Saturday, 24 March 2007

The twenty-fourth of March

The faith that can move mountains needs three ingredients to work: belief in yourself, belief in others and the ability to draw on your inner strength*

Some of you may have noticed that I've missed a day or two. This is partly because of ongoing health issues. However, I couldn't resist the opportunity to comment on the distinction between faith and belief.

First, so that there's a copy here for your convenience, I'll mention that the saying is almost certainly making reference (whether the author knows it or not) to something Jesus said:

Afterward the disciples asked Jesus privately, “Why couldn’t we cast out that demon?”
“You don’t have enough faith,” Jesus told them. “I tell you the truth, if you had faith even as small as a mustard seed, you could say to this mountain, ‘Move from here to there,’ and it would move. Nothing would be impossible.”—Matthew 17:19–20 (NLT)

Anyway, today's saying seems to conflate the idea of faith with that of belief. This is a common thing to do, but I don't like it. I don't like it because I think the distinction is important, and the English language is lucky to be able to make that distinction so easily. Someone may be able to correct me, but I think I remember reading somewhere that Biblical Greek makes no such distinction, and nor does German.

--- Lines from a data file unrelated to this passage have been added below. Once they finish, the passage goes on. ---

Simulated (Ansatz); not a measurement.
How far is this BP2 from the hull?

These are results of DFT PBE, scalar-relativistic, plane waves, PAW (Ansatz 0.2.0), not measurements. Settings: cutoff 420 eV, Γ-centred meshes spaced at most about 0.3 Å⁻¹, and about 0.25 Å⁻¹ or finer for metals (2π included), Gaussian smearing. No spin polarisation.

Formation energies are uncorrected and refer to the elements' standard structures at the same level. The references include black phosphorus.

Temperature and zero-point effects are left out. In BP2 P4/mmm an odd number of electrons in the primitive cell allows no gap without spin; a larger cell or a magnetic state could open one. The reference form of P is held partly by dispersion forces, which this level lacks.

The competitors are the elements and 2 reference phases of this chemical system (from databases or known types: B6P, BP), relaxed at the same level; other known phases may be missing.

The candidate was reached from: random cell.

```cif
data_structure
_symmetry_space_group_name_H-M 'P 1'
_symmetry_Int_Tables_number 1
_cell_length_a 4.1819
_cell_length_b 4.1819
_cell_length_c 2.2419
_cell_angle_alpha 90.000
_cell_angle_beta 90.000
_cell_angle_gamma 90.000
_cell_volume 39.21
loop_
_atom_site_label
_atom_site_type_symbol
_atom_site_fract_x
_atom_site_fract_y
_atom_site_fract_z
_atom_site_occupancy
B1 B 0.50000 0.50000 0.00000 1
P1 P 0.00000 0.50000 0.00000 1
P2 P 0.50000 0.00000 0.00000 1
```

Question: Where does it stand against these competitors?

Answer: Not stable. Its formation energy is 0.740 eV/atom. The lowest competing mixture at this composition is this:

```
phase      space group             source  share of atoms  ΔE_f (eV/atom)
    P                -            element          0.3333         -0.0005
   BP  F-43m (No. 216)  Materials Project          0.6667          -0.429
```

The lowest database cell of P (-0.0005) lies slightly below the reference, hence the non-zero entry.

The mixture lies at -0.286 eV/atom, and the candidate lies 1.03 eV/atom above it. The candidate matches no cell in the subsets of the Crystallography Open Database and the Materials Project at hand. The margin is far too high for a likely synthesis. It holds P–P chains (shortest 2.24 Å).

So what is the distinction? I'm glad you asked. I'll tell you what the distinction is in my mind, which may or may not approximate the distinction in some other people's minds. In my mind, belief is the mere intellectual acceptance of the truth of a set of statements; faith is more than this, and involves faithfulness. (You may notice that faithfulness coincidentally is a relatively similar word to faith.)

Arguably, belief isn't even the most important part of faith. In fact, in the Bible, Job seems to display faith and belief actually at odds with each other. He believes that God is attacking him, but he continues to have faith in God's character. Job says this about God:

Why do I put myself in jeopardy
and take my life in my hands?

Though he slay me, yet will I hope in him;
I will surely defend my ways to his face.

Indeed, this will turn out for my deliverance,
for no godless man would dare come before him!—Job 13:14–16 (NIV)

(You may have noticed that since near the beginning of the year, I've been using the New Living Translation consistently, so that you can't accuse me of choosing a translation for each passage to agree with my point. Well, for this passage, I'm choosing the New International Version because it agrees with my point; this appears to be one of the more difficult passages in Job to agree on a translation for. However, I think this is a nice compact way of illustrating one of the things going on in Job's mind. Read all of Job (in the NLT, if you like), and tell me if you disagree with me.)

Since I'm not a scholar of ancient Greek, you should probably discount the credibility of what I'm about to say, but I'm inclined to believe that the lack of distinct words for faith and belief probably caused the confusion we're inclined to have when we compare James 2:14–26 with things Paul kept saying about faith, for example: Romans 4, Galatians 3:1–14, Ephesians 2:8–9, and so on. When I read the James passage in context, and come across bits like verse 19—"You believe that there is one God. Good! Even the demons believe that—and shudder."—I really do think that James is talking about mere belief, rather than faith, and it puzzles me why the translators have sometimes chosen faith and sometimes belief when they come across words beginning with πιστ.

I find it interesting that the German language makes no distinction between faith and belief, because the most famous Reformer, Martin Luther, was German (and I've just discovered that I'm exactly 500 years younger than him). Fortunately, the Reformation benefited from the distinction being present in Latin; one of the catch-cries of the Reformation was sola fide, meaning by faith alone, not by belief alone, which I assume would be something like solo credo (but I'm honestly just guessing; when you're correcting my pronouncements on German, Gemma, feel free to consult with your sister or anyone else appropriate about my pronouncements on Latin—and ancient Greek, for that matter).

Finally, I want to include a quote from Mere Christianity, by C. S. Lewis. This is from near the beginning of book 3, chapter 11.

Roughly speaking, the word Faith seems to be used by Christians in two senses or on two levels, and I will take them in turn. In the first sense it means simply Belief—accepting or regarding at true the doctrines of Christianity. That is fairly simple. But what does puzzle people—at least it used to puzzle me—is the fact that Christians regard faith in this sense as a virtue. I used to ask how on earth it can be a virtue—what is there moral or immoral about believing or not believing a set of statements? Obviously, I used to say, a sane man accepts any statement, not because he wants to or does not want to, but because the evidence seems to him good or bad. If he were mistaken about the goodness or badness of the evidence that would not mean he was a bad man, but only that he was not very clever. And if he thought the evidence bad but tried to force himself to believe in spite of it, that would be merely stupid.
Well, I think I still take that view.